# Proof: A point is a limit point of S is a limt of a sequence

1. Nov 14, 2015

### zigzagdoom

Hi guys,

I attempted to prove this theorem, but just wanted to see if it a valid proof.

Thanks!

1. The problem statement, all variables and given/known data

Prove that x is an accumulation point of a set S iff there exists a sequence ( s n ) of points in S \ {x} that converges to x

2. Relevant equations

N * ( x; ε ) is the x - deleted ε - neighbourhood of x

3. The attempt at a solution

Suppose that x is an accumulation point of a set S. Then N * ( x; ε ) ⋀ S ≠ / Ø

Now consider any y such that y ∈ N * ( x; ε ) ⋀ S. Since N * ( x; ε ) ⋀ S ⊆ S \ {x} ,we know that S \ {x} ≠ Ø .
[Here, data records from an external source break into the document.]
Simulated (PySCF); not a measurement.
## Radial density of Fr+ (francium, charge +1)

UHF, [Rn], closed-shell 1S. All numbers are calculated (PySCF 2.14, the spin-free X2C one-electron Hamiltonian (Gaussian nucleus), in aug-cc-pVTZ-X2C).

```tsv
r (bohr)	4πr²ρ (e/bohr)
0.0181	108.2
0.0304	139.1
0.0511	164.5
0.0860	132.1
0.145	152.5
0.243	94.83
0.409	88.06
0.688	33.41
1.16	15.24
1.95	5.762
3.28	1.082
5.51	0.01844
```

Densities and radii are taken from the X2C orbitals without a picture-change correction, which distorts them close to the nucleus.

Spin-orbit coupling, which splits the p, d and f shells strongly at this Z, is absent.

Since y ∈ N * ( x; ε ) , 0 < | y - x | < ε , which means | y - x | < ε for any y. Now consider any sequence of y ∈ N * ( x; ε ) and call this ( s n ).

For every n > N, where N can be any number of the index, |( s n ) - x|< ε which means ( s n ) converges to x.

Conversely, suppose that there exists a sequence ( s n ) of points in S \ {x} that converges to x .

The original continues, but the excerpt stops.